What we want to quickly discuss here is the gap between the teaching of a theory and testing somone’s knowledge of that theory , and Casual learning which is the passing on some practical, basic messages – via a short-form video, written article, or audio clip – that may help someone in their personal or profesional life. Its value lies in the ability for these “casual learners” to take something away from the session, and immediately use it in their everyday lives. The test is in practice, not formally.
If casual learning can take place as part of a virtual community of learners who are using those basic lessons in their workplace or wherever, they can come back to that community to discuss how they may have helped them do their job better, solve a problem and share experiences – this drives innovation and new ways of using ideas. This is why casual learning is suited to a mobile or online environment being used by a professional development audience.
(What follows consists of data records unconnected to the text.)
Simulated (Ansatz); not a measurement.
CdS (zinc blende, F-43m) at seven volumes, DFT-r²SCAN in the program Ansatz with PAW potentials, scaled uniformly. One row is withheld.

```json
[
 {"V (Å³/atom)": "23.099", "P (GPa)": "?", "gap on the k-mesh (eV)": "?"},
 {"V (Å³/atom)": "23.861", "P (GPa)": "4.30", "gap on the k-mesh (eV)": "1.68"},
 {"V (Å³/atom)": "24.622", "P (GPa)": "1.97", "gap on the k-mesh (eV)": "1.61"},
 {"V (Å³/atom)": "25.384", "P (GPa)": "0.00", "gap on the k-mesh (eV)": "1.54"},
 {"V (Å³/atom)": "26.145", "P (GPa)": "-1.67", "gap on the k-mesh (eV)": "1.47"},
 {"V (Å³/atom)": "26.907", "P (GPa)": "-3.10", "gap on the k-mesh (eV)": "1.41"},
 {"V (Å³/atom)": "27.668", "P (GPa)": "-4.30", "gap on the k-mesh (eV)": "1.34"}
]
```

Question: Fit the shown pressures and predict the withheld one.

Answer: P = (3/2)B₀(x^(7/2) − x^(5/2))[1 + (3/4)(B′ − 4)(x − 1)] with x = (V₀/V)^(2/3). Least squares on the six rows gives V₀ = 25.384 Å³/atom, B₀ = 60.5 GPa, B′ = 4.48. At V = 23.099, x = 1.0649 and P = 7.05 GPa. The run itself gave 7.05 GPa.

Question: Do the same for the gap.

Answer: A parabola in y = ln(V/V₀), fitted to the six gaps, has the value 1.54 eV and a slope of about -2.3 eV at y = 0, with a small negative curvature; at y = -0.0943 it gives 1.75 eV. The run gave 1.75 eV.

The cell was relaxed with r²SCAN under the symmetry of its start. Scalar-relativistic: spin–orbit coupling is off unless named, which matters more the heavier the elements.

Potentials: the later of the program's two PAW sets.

In an academic learning environment learners come back to their virtual campus to be graded on their understanding of the theory – not their ability to innovate or change it – requiring tests, and the creation of grading to judge an individuals’ progress. This takes resources and, what’s more, the use of credible resources to fairly grade them.
This is why even an online university requires infastructure and bureacracy that mirrors a “real university” and for what gain? Especially if, as we are now discovering, students may not be learning anyway – preferring to cheat their way through courses that have no actual standing. Distance learning through universities traditionally involves on-campus, supervised testing and sessions for a reason. It gives them credibility and motivation to study and think. But then, of course, they lead to real qualifications and cost real money.
Offering the material of the world’s top theoretical minds is fantastic, but is the MOOC model really one that will work long-term or is all just hype? Will it lead to a more innovative world? Current evidence suggests not.
When news of the plagarism and cheating on the meaningless tests of the meaningless courses comes to light it simply drags the whole concept down from being “changing the face of learning” to that of being “kind of interesting” in the mould of Wikipedia.